Call to explain - yes.
Having a discussion/ conversation - yes.

I think from a core perspective we haven't put enough thought into how satellites should behave and how autonomous they can be in terms of choosing their own transaction mode. How about I organize a meeting for next week and invite the core maintainers as well as the transport maintainers into a call where we agree on a future direction / common behavior and raise follow up issues after that call? // cc @Particular/azure-service-bus-maintainers @Particular/azure-storage-queues-maintainers @Particular/sqlserver-transport-maintainers @Particular/rabbitmq-transport-maintainers

@danielmarbach Do you still want to try and organize a call for this?
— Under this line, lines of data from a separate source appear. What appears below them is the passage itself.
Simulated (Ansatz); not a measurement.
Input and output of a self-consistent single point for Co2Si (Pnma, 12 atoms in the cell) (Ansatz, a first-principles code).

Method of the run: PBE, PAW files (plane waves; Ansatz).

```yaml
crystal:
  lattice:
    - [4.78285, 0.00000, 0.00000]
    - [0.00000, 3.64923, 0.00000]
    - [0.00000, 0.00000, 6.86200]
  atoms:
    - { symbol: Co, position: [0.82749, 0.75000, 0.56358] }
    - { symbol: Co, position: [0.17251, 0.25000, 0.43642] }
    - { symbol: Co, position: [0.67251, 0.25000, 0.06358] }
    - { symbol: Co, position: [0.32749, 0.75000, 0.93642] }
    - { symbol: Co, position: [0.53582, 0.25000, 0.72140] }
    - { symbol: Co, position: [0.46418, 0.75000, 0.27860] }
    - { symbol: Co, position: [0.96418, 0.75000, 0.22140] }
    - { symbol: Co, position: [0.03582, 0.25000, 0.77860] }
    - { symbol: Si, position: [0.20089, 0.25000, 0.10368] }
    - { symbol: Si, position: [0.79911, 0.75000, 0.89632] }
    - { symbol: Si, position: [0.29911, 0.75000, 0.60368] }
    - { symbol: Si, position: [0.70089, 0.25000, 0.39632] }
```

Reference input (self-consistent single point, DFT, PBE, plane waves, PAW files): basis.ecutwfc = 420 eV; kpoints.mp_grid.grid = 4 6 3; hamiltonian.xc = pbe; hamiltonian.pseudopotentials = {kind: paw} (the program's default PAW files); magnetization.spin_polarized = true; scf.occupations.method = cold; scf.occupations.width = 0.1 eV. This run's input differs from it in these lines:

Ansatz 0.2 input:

I saw no response until now when I found out that transport maintainers gave a thumbs up. I'll see what I can do

We had a call with @bording @timbussmann @SeanFeldman @boblangley this is the outcome and action points:

We concluded that if only it would make sense for a satellite to lower the transaction mode for performance reasons. We think that is not a use case we want to support because the future of satellites is currently not well known. For example, we could envision that you could just build a message pump and a dispatcher yourself by accessing the transport infrastructure. In the light of that we will go ahead with the following:

  • Obsolete with warning AddSatellite which allows passing in a transaction mode
  • Add a check inside the obsoleted AddSatellite which throws if the requested transaction mode is different from the main input one
  • Add an API AddSatellite which doesn't allow to specify the transaction mode; the core will automatically set the main input queue transaction mode

Meeting recording

I'll update the description of this issue.

I'm good with the proposed actions

@danielmarbach I [this comment] I summarized the problems one would encounter when trying to put together a pump and a dispatcher. I'll prepare a pull that addresses them.